4) Attendee drop-out ratio
This webinar metric indicates the number of attendees who left the webinar before it ended. It is calculated by dividing the number of dropouts by the total number of attendees and expressing it as a percentage.
5) Attendee intent signals
These are indications or behaviors exhibited by attendees that indicate their interest or intent to take further action like making a purchase or signing up for a demo.
Intent signals can fuel your sales and customer success teams with insights to highly personalize their campaigns and improve their efficiency. It also allows the marketing teams to align with sales closely.
Some key intent signals to track can include asking questions about product details, requesting a demo, or expressing interest in purchasing. Tracking and analyzing attendee intent signals can help identify potential leads and gauge the effectiveness of the webinar in driving desired outcomes.
You can also capture attendee intent via webinar feedback forms.
However, this can be classified as just a metric and not a KPI.
6) Number of webinar replays and on-demand requests
This metric refers to the number of views or plays the recorded webinar receives after it has been made available for on-demand viewing. It helps measure the long-term impact and reach of the webinar beyond the live session and provides insights into audience demand for accessing the content at their convenience.
7) Webinar to sales
This webinar metric measures the direct impact of the webinar on sales conversions. It tracks the number of attendees who converted into paying customers or made a purchase as a result of attending the webinar. Calculating the webinar-to-sales ratio helps determine the webinar’s effectiveness in generating revenue.
8) Influenced pipeline
This webinar KPI can be tracked to measure the financial success of a webinar. Use it to assess the impact of the webinar on the sales pipeline or sales funnel. It measures the number of potential leads or prospects that were influenced or moved forward in the sales process as a result of attending the webinar.
This metric is valuable for evaluating the webinar’s role in generating leads and contributing to the overall sales pipeline.
9) Webinar view duration
In this world of Zoom fatigues and brevity, webinars (as a marketing tool) may be assumed a dead format. But that’s not the case.
With webinars replacing in-person events and bringing communities together, it is more important than ever to measure the webinar view duration. After all, you don’t want your audience to leave, right?
The webinar view duration indicates how engaging your content, resources, and speakers were.
Pro tips from Airmeet: To boost the average viewing duration, try and engage your audience throughout the webinar. In Airmeet, you can use chat, polls, q&a, emojis to engage your audience.

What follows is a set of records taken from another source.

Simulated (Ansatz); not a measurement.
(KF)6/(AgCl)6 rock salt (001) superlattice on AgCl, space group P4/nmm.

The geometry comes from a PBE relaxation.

For example, if you are running an educational webinar, using the polls will help you understand who is following the course or absorbing the subject matter.
Or, you can also use the upvoting feature to answer more pressing audience questions faster. In Airmeet, you can even bring the questions on the screen during the webinar event.
10) Engagement during the webinar
One of the best ways to measure the success of your event is customer feedback.
To begin with, you can start up with a simple poll nearing the end of the event itself. Post that, you can send a detailed survey and ask questions like what parts they enjoyed the most, which parts they found the most useful, and also what regarding the different kinds of content that were covered.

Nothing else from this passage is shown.